Improving Manufacturing Applications of Machine Learning by Understanding Defect Classification and the Critical Error Threshold

David Blondheim

September 13, 2023

Machine learning (ML) unlocks patterns and provides insight into data that organizations are using for financial value and knowledge. Use of machine learning in manufacturing environments is increasing, yet sometimes these applications fail to produce meaningful results. A critical review of how defects are classified is needed to appropriately apply machine learning in a production foundry and other manufacturing processes. Four elements associated with defect classification are proposed: Binary Acceptance Specifications, Stochastic Formation of Defects, Secondary Process Variation, and Visual Defect Inspection. These four elements create data space overlap, which influences the bias associated with training supervised machine learning algorithms. If this influence is significant enough, the predicted error of the model exceeds a critical error threshold (CET). There is no financial motivation to implement the ML model in the manufacturing environment if its error is greater than the CET. The goal is to bring awareness to these four elements, define the critical error threshold, and offer guidance and future study recommendations on data collection and machine learning that will increase the success of ML within manufacturing.

Studies on ML have highlighted the challenges with applying it in manufacturing in three key areas:

Pre-deployment stage: Companies must gather the right quality data in sufficient amounts.
Deployment stage: Challenges are associated with gathering large amounts of data and ensuring hardware and software systems can handle the volume of data.
Nontechnical items: Acceptance of ML model for people who have no background in data science and people questioning the practical value ML can provide in manufacturing.

The pre-deployment stage is critical to ensure the data used for ML training is correct. Misclassification of training data can lead to errors, specifically within supervised ML algorithms. Supervised and unsupervised ML are the most used algorithm types in ML applications. In supervised ML, algorithms are trained from labeled data sets. Multiple input values are provided to a supervised ML algorithm to find a pattern to help accurately predict a future result. The algorithm is trained on both the inputs and results. It is then tested against a data set that the algorithm was not trained on to see how well the model can predict results. As will be discussed, misclassification of products occurs in production manufacturing environments. This noise introduced into the supervised ML algorithm leads to poor modeling, prediction failures, and ultimately ML not being implemented. In unsupervised ML, no results are known in the data sets. Only the input parameters are provided for the algorithm to detect patterns. Unsupervised ML focuses on clustering analysis and anomaly detection. The focus of this work is on supervised ML as it is commonly used in manufacturing applications of ML. Supervised ML would be used in classification predictions, such as predicting part quality.

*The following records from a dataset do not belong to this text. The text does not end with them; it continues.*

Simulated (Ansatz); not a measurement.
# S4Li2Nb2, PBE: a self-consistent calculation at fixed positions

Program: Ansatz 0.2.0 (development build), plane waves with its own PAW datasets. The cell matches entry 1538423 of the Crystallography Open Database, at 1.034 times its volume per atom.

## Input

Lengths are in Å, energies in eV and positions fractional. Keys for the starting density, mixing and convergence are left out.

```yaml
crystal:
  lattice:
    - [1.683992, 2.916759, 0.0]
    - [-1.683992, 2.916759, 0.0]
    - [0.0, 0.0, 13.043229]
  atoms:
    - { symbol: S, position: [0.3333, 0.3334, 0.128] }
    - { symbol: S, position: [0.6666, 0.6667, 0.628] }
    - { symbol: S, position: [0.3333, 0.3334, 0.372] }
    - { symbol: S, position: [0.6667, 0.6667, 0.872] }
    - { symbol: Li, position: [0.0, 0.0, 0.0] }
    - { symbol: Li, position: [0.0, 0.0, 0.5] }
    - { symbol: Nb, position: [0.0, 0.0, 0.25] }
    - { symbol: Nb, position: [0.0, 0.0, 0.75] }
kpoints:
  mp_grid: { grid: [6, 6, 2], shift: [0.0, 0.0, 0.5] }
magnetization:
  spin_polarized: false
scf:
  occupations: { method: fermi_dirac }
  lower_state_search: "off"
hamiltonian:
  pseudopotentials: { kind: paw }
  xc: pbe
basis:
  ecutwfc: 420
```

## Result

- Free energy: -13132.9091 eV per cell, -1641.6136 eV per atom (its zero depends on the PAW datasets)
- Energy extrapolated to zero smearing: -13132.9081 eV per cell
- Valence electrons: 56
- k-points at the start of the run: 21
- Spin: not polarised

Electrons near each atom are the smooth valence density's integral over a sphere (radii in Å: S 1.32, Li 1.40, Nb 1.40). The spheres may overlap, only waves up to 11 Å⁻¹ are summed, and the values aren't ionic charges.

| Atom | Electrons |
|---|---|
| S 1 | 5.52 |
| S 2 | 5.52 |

Misclassification of results causes data space overlap in machine learning that can fundamentally diminish the results. Overlap occurs when multiple classifications of training data results occur in the same dimensional data space (Figure 1).

Misclassifications of defects can make applications of supervised ML exceed a critical error threshold (CET) rendering the model financially useless. Proposed are four elements of defect classifications in production environments that cause these issues for ML:

Binary acceptance specifications.
Stochastic formation of defects.
Secondary process variation.
Visual defect inspection.

These four elements are reviewed here from the high-pressure die casting (HPDC) perspective. Due to the modularity of these elements and the generality of the CET, these concepts have applications in other manufacturing processes such as sand casting, permanent mold casting, machining, painting, and assembly.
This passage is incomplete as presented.